This week I’ve been to see the surrealists at the Tate Modern in London, and read about the surrealists at the Conservative party conference in Birmingham. God knows what Cameron was talking about, with his line about spreading privilege – Knighthoods for all? Everybody off to Eton and Oxbridge?
The Tories are in trouble. They’re behind in the polls, their plan to rejig electorate boundaries has come unstuck, and their own supporters don’t think they can win next election, due in two years. Cameron is desperate to get rid of the image of the “nasty party”, who only govern in the interests of the rich. “Spreading privilege” is not a line that’s likely to work; it is more a tribute to how much he has been thrown off balance by Ed Miliband’s speech at the Labour party conference.
But they are still the same old Tory Party. When in trouble, embrace Laura Naude. Earlier in the week the new Justice Secretary Grayling’s line was to promise that homeowners defending their property against burglars would not be prosecuted if they used unreasonable force. Prosecution would only happen if the force was egregiously unreasonable. Stabbing would be ok if they were conscious; stabbing while unconscious would not.

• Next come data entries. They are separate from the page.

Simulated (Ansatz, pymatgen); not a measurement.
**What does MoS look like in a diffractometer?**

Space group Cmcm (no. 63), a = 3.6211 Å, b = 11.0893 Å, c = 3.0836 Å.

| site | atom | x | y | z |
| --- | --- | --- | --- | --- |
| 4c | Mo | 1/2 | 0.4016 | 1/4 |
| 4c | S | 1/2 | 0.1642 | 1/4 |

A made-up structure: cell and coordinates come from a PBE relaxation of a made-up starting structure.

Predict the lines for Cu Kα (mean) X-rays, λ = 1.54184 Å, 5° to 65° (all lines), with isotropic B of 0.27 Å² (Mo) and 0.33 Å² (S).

We should remember that the Tories around the world talk to each other and share ideas for campaigning and communications. So as National gets more desperate in New Zealand we might perhaps look to see “Stabber Collins” replace “Crusher Collins”. After all, Cameron borrowed his lines from Key; Tories are different because they are “aspirational”. Yeah right – for themselves.
More importantly, Tories on both sides of the world are wedded to austerity politics. Not for the top end though; Osborne and English have both cut the top rate of tax, and refused any kind of wealth tax. Spreading privilege doesn’t go that far.